Observing Project 12F Irregular and Eruptive Variables

Not every variable star behaves on a precise or even semiregular schedule. Sometimes certain stars, giant stars most likely, may suddenly erupt and gain considerable brightness for a time before fading back. Sometimes after such an eruption, the star may actually fade considerably below its normal brightness before slowly recovering.

Gamma Cassiopeiae is an example of such a star. Throughout the recorded history of modern astronomy, Gamma Cassiopeiae maintained a constant brightness of magnitude +2.25. But suddenly in 1937, the star brightened to magnitude +1.6 as it ejected a shell of gas. By 1940, Gamma Cassiopeiae had faded all the way to magnitude +3.0 and did not recover its original luminosity until 1966. What causes a seemingly stable star to suddenly erupt in this way is not known but any large star in the sky can behave in this way.
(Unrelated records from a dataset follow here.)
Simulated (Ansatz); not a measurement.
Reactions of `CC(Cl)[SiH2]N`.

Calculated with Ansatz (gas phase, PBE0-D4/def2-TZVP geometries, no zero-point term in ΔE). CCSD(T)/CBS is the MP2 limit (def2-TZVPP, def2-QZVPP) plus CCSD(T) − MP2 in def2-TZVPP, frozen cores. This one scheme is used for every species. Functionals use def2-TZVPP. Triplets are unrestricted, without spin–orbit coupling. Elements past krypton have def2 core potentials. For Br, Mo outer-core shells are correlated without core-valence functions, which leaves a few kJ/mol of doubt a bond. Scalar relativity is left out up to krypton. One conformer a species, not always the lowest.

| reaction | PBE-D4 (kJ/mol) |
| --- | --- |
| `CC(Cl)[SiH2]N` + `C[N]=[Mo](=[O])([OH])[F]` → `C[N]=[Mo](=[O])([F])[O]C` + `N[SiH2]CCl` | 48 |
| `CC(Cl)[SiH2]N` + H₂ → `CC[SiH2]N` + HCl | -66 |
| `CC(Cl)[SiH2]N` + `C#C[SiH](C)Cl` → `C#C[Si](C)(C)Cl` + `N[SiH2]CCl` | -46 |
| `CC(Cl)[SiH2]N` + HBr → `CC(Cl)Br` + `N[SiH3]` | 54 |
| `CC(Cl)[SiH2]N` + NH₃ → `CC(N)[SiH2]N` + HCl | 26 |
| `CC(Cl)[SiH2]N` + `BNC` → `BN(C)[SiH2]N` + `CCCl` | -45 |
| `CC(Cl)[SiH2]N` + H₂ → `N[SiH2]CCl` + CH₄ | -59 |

In July 2000, Delta Scorpii (the middle star in the head of the scorpion) flared from its normal magnitude +2.3 to +1.8 and some estimates of its brightness ranged as high as +1.6 in 2002. Delta Scorpii normally shines with 3,000 times the luminosity of the Sun, but the eruption swelled that value to 5,000 Suns, a 67% increase in luminosity. Delta Scorpii has since been slowly fading back towards normal. How much it will fade is not known and the star will have to be monitored carefully for many years. Both Delta Scorpii and Gamma Cassiopeiae are spectral type B0 stars that have begun to evolve off the main sequence into the helium-fusing stage of their lives.

Just because stars are cool and faint does not mean they cannot be eruptive in nature. The tiny red dwarf Wolf 359, located in Leo the Lion, is an example of a UV Ceti type variable. Such stars are prone to sudden and violent outbursts of activity. Unlike with eruptive giants, which display activity on a long-lasting and global scale, UV Ceti types display a sudden rapid brightening that occurs over seconds and then return to normal brightness over less than thirty minutes. Wolf 359 is not particularly violent like UV Ceti or Proxima Centauri can be, but it is much more easily observed than the other two. Wolf 359 can suddenly brighten from its normal magnitude +11.0 to magnitude +9 and fade back within a few minutes. Another interesting, though unobservable aspect of flare star behavior is that while a star may brighten one or two magnitudes visually, flare stars are at their brightest in the X-ray region of the spectrum. A flare on Wolf 359 may produce X-rays 10,000 times more intense than the most powerful solar flare on our Sun. Most of the red dwarves in the Sun's vicinity are known to be UV Ceti type variables including Proxima Centauri, DX Cancri, Lalande 21185, Ross 154, Ross 248 and Barnard's Star. Despite the fact that all are less than twelve light years from Earth, all require telescopes to see, but they can be worth monitoring.